Some private BitTorrent trackers monitor their members to ensure users upload as much as they download. Supporters say monitoring the upload/download ratio encourages sharing, resulting in faster download speeds. Those who do not reach the minimum ratio are normally banned from using the tracker.
To monitor user ratios’, trackers depend on clients reporting their true upload and download statistics. Programmers are increasingly exploiting this vulnerability by developing software which falsifies upload and download reports to the tracker.
The exploit was first widely publicized over a year ago, but no solution has yet been found. Only standard code is sent to the tracker, which is impossible to verify using the current BitTorrent protocol.
As ratio cheating software is becoming easier to use and more readily available, the pressure is on Bram Cohen and BitTorrent Inc. to update the protocol to catch ratio “cheats”.
However, Bram Cohen has told Zeropaid that he stands by the comments he made in 2005, arguing that ratio monitoring is destructive to sharing.
“[Leechers are] engaging in perfectly reasonable and non-destructive behavior and the site is trying to punish him for it, thus fostering the creation of clients which lie about their statistics. This is the site's fault, and the result could do serious damage to the value of BitTorrent statistics generally. Sites which do this are being extremely destructive, and the way they grandstand about how they're fostering sharing really ticks me off,” he said.

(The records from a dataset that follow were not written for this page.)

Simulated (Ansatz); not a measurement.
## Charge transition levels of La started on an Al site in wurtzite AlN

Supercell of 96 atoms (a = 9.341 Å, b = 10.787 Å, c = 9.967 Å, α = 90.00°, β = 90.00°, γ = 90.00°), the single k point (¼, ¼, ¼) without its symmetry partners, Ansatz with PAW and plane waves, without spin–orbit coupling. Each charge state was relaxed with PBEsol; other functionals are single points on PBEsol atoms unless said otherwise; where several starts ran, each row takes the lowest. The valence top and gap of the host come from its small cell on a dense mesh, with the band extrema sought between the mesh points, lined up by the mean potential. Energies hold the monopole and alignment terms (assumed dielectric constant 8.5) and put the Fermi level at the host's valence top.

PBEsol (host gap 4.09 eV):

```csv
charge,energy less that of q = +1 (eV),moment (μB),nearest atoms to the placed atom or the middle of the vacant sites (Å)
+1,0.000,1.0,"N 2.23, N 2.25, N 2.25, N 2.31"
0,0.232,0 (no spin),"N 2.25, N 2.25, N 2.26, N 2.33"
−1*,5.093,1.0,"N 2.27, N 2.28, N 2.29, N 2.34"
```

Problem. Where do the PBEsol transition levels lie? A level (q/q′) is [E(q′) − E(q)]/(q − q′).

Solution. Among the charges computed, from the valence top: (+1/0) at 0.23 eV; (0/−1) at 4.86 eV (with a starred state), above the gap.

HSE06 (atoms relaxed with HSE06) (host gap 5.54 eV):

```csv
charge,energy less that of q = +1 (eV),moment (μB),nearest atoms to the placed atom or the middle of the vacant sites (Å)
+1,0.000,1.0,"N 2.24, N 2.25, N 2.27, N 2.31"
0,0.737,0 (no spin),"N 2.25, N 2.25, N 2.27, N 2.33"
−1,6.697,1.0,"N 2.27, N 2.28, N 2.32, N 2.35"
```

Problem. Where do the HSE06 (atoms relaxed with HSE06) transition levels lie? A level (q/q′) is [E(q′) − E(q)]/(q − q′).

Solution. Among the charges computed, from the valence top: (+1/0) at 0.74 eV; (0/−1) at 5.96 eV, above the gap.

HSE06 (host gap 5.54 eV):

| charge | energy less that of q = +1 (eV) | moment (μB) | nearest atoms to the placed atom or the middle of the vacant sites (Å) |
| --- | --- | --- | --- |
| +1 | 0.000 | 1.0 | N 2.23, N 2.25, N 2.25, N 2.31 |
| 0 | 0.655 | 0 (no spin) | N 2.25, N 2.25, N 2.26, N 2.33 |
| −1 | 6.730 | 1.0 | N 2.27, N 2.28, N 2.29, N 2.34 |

Bram argues that the tit-for-tat nature of protocol is sufficient enough to stop destructive leeching. The BitTorrent protocol is robust enough to handle file sharers who limit their upload and do not seed after the file has finished downloading.
“Even if almost everyone quit the instant their download was completed you'd still have decent download rates, they'd just be closer to everyone's upload rates,” he explains.
By definition this means download speeds will be slower, which could easily be classed as “destructive”.